Racists come in all sizes, colors and creeds. This, I know. Yet of all the racially tinged incidents I figured I might one day write about, this one wasn’t it.
It occurred the evening of Aug. 8 at a packed music festival at Civic Center. As he was headed out, Mark Gruber was stopped by a man. He told his friends he would catch up.
As he stood chatting, another man — an acquaintance of the man he was chatting with — said something vile.
“What’s going on?” Gruber asked the new man. “Why are you being so racist?”
The new man replied that Gruber had better shut up or he would be beaten up. “What are you talking about?” Gruber said, puzzled.

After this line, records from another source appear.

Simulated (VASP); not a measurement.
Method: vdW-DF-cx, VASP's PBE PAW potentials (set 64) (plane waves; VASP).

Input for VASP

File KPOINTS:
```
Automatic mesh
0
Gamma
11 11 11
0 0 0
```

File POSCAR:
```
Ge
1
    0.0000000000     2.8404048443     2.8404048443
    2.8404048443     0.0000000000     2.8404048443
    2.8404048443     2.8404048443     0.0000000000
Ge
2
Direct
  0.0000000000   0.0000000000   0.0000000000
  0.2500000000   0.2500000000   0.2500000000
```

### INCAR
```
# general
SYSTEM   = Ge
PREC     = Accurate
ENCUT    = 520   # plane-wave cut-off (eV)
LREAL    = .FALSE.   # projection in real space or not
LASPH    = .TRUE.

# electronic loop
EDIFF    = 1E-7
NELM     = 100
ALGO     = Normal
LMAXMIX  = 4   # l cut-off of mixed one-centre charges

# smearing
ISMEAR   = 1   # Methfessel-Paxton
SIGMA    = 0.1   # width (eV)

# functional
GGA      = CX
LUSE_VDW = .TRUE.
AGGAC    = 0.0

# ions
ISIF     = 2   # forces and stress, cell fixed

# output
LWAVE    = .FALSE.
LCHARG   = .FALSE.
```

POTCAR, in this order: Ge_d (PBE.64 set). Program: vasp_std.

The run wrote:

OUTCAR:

The next thing Gruber knew, he had been sucker punched, his lip split and his nose fractured. Police officers and witnesses subdued the attacker, who was charged with a bias-related felony.
Mark Gruber is white. He is a Denver rabbi, a Hebrew teacher and as gentle a soul as you will meet.
Allen Trent Watkins is black. “Let’s get out of here before I start beating up white guys,” is what he told the man chatting with Gruber, which led to it all.
Being victimized simply because of what you look like is a vile crime. In my book, the perpetrators are just below killers, rapists and child-sex offenders.
To this day, Gruber says he does not know what set the man off. But the attack has changed him, he says, and that is more than a bit of a shame.
He is a man who knows relatively little about hate and bias.
He said he remembers house sitting one evening in a mostly all-black neighborhood in Denver.
It was late. He heard the banging on his front door. A black man was being chased by his wife, who was wielding a handgun.
No one else in the neighborhood would answer their door. He let the man in. He talked the woman into handing him the gun. A day later, she thanked him for saving herself and her marriage.
His beating, though, has changed him.
“It changed me in terms of being more cautious now,” he said. “It hasn’t affected my level of loving others. I am just more discerning now.”
I asked him what that meant. He, by his own description, is a “teaching and loving wandering Jew.”
“I ask myself now who will benefit more from the time I spend, versus those who will scoff at it,” he says.
“I don’t look at life with a jaundiced eye, no. I am just paying more attention. It’s better. I am learning to get back on the bike.”
I was going to press him harder, but I felt terrible for him. I felt terrible for the loss of innocence he clearly endured, although I know he would argue with me for 30 years that he had not.
He is more upset that Watkins’ lawyer has negotiated with the district attorney to plead guilty to a misdemeanor bias-related crime. Apparently, he said, the man suffers from schizophrenia, which led to the attack.
All Gruber wants, he said, is to address the man at his sentencing next month.
“I plan to say something, exactly what I don’t know,” he said.
“Jail, I know, will only make him worse. But I want him to hear me, get him to see there was no point to what he was doing.
“I want him,” Mark Gruber said, “to ruminate on what he did, how things could have been so different.”